Why this project exists

Parse structured log lines into timestamp, level, and message fields, then count entries by level and optionally filter. You will learn string splitting on delimiters, datetime parsing, and building analysis summaries.

Run (copy/paste)

Use <repo-root> as the folder containing this repository's README.md.

cd <repo-root>/projects/level-1/04-log-line-parser
python project.py --input data/sample_input.txt
pytest -q

Expected terminal output

=== Log Analysis ===

  2024-01-15 09:30:00 [INFO]    Server started on port 8080
  2024-01-15 09:30:05 [INFO]    Database connection established
  2024-01-15 09:31:12 [WARNING] Slow query detected (2.3s)

  Level counts: INFO=2, WARNING=1
5 passed

Expected artifacts

  • data/output.json
  • Passing tests
  • Updated notes.md

Checkpoint: Baseline code runs and all tests pass. Commit your work before continuing.

Alter it (required) — Extension

  1. Add a --after flag that only shows log entries after a given timestamp.
  2. Add a "most active hour" metric that shows which hour had the most log entries.
  3. Re-run script and tests.

Break it (required) — Core

  1. Add a malformed line like not a log entry at all -- does parse_log_line() return None or crash?
  2. Add a line with an invalid timestamp like 9999-99-99 00:00:00 -- does datetime.strptime() fail?
  3. Use --level CRITICAL when no CRITICAL entries exist -- does filter_by_level() return an empty list?

Fix it (required) — Core

  1. Ensure parse_log_line() returns None for unparseable lines instead of crashing.
  2. Wrap datetime.strptime() in a try/except to handle invalid timestamps.
  3. Add a test for the malformed-line case.

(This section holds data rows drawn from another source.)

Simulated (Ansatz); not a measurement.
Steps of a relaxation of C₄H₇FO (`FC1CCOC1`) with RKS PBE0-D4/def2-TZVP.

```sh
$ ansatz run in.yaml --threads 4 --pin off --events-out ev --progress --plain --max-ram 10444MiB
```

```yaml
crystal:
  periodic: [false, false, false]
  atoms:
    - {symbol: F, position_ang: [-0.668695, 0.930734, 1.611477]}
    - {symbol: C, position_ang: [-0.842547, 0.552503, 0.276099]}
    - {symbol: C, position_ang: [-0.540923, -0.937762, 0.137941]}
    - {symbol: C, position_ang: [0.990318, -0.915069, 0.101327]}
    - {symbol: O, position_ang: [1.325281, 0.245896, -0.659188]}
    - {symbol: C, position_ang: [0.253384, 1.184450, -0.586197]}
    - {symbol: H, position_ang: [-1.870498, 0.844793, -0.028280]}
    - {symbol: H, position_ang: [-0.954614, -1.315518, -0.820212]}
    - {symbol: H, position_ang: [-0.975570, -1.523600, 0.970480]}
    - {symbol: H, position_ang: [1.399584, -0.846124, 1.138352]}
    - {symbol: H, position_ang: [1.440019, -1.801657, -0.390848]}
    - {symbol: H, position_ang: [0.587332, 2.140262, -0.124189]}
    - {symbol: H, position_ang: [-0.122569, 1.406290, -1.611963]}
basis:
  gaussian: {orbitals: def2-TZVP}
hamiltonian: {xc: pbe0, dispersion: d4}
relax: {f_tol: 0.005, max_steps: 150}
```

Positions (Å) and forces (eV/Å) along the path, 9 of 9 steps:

Checkpoint: All modifications done, tests still pass. Good time to review your changes.

Explain it (teach-back)

  1. Why does parse_log_line() use string splitting instead of regex for this log format?
  2. What does datetime.strptime() do and what happens when the format does not match?
  3. Why does count_by_level() use a dict instead of separate counters for each level?
  4. Where would log parsing appear in real software (monitoring dashboards, incident response, audit trails)?

Mastery check

You can move on when you can: - run baseline without docs, - explain one core function line-by-line, - break and recover in one session, - keep tests passing after your change.



Stuck? Ask AI

If you are stuck after trying for 20 minutes, use one of these prompts:

  • "I am working on Log Line Parser. I got this error: [paste error]. Can you explain what this error means without giving me the fix?"
  • "I am trying to split a log line into timestamp, level, and message. The format is [2024-01-15 10:30:00] INFO: message. Can you give me a hint about how to extract the parts?"
  • "Can you explain datetime.strptime() format codes with examples that are not about log files?"